What Was Found - and Why It Matters

The ten new veins were drilled as part of near-mine exploration conducted in late 2025 - a deliberate effort to test ground adjacent to active mine workings rather than venture out to remote frontiers. Every one of the new intercepts returned silver grades materially above what currently sits inside the Galena Complex's official Mineral Resource and Mineral Reserve statement. That distinction matters: these are not low-grade curiosities on the fringes of the deposit. They are high-grade extensions threading through rock that already hosts over 100 million ounces of silver across proven, probable, measured, indicated, and inferred categories.

The Galena Complex is not a simple ore body. It hosts two fundamentally different types of mineralization underground. Galena ore - the silver-lead variety that gave the mine its name - has historically dominated production and has yielded more than 240 million ounces of silver and 1.7 billion pounds of lead over the mine's lifetime. Tetrahedrite ore, the silver-copper-antimony type, hosts higher silver grades and carries the critical mineral kicker: antimony, a silvery brittle metal with defense, electronics, and energy storage applications that the United States currently imports more than 90% of - primarily from China, Russia, and Tajikistan. Seven of the ten newly discovered veins are tetrahedrite-type, meaning they carry silver, copper, and antimony in a single intercept.

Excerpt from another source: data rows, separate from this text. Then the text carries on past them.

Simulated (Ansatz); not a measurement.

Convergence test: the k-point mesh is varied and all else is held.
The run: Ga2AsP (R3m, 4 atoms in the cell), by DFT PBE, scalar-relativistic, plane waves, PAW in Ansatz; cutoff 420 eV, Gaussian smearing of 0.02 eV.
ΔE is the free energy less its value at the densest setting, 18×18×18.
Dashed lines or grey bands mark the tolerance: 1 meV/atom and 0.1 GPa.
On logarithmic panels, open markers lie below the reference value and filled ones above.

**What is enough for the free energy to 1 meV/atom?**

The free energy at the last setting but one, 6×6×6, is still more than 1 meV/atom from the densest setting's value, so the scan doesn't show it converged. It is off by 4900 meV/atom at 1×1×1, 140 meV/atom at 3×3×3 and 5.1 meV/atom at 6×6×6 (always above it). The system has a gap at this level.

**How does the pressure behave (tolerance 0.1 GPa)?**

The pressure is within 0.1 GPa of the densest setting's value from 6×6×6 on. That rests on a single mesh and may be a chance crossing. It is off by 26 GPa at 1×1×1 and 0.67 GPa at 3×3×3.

Paul Andre Huet, Chairman and CEO of Americas Gold and Silver, put it plainly: the results demonstrate the mine's capacity to keep delivering world-class silver intercepts more than 120 years after opening. What makes the discoveries operationally significant, beyond the grades alone, is their location. Because they sit near existing mine infrastructure - close to current workings and shafts rather than deep in unexplored ground - they can potentially be developed without the long lead times and capital requirements that remote discoveries typically demand.

The Record Drilling Campaign

The ten new vein discoveries did not emerge from a routine drill program. They emerged from a late-2025 near-mine exploration push that the company has now used as the blueprint for what it is calling the largest exploration campaign in its history. For 2026, Americas has approved approximately 64,000 meters of drilling companywide - split between the Galena Complex (including the recently acquired Crescent Mine) and the Cosala operations in Sinaloa, Mexico.

The 64,000-meter commitment represents a significant step change from prior programs. Underground and surface drill rigs are being mobilized to Crescent, a past-producing mine approximately nine miles from Galena that Americas acquired in December 2025. Crescent produced more than 25 million ounces of silver between 1917 and 1981 at an average grade of 891 g/t - ranking it among the world's highest-grade historic silver operations - and has not seen a systematic drill program in decades. The company holds a historical resource estimate of 3.8 million ounces in the Measured and Indicated category and 19.1 million ounces Inferred, though these figures predate current management and have not been updated under NI 43-101 standards.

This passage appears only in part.